Of course it's because I'm 40 in a few months that I feel the need to blog. Well, it's not so much needing to blog as feeling the need to plan and achieve. I don't mean I've a tonne of stuff to do before I'm 40; I mean I'm lost, and I want to know where I'm going before I hit it.
There's only one particular, unremarkable, predictable) target I have before the big birthday - and it's weight related. I am so ordinary. So the goal is 52kg, which is around 114lbs or 8st2ish. For me that would be skinny, but hey let's see.
And I suppose this is why I'm writing in a blog - to keep myself honest with no excuses. Ordinarily I keep any goals and ambitions close to me, for fear of failure & humiliation. But it means that I don't get support - how could people support me if they've no idea what I'm trying to do? I imagine that people have no idea some of the things that are most important to me - I almost pretend disinterest. Especially if (like now) there's something preventing me from working towards what I want to do. So sport is a really big deal to me, but with a year or so of injury, and not able to train properly, I'm more and more frustrated. So I avoid talking about it and laugh it off.
This is an interesting process - I was expecting to write light-hearted stuff (although with little pretention to wit)but it's become deep introversion already.

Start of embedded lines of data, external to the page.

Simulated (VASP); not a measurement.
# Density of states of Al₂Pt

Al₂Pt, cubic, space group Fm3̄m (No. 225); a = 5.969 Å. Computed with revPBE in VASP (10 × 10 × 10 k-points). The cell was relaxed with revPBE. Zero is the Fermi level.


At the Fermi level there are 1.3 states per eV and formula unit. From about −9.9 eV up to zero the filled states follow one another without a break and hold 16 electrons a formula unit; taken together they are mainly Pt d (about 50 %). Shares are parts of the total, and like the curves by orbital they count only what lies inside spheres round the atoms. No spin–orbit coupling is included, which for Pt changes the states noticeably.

Ok. I'll finish with things that are in my head that I'd like to do - or work on - at some point but normally wouldn't dare tell people. Some of these don't have specific goals, but I will put down what's in my head for the ones that I have thought of, even though they may be Wildly Optimistic. Capitalised because Wild Optimism would be a lot better than worrying.
In no particular order:
o running a sub 3hr15 marathon, running a sub 1hr30 half marathon, running a sub 40min 10k. (A couple of years ago I did sub 1hr33, and sub 42, if I remember correctly...)
o cyclocross
o time trialling - improving on previous times, which weren't great
o triathlon - at least get an Ironman done, though I'd like to do some Olympic distance at speed
learn German
o work on job/career - lots of learning to do, and need to be in a less stressed mindset than I am now, through whatever means is needed
o then there's the house and garden to work on!
o and I've some sewing projects to do too
o and a fancy to do some DIY/woodwork
o oh gosh, nearly forgot piano & cello - long neglected, used to be good at cello, reasonable at piano
Enough. Quite obviously I'm a muddle of things I must do and no plan to get there. So this is the start.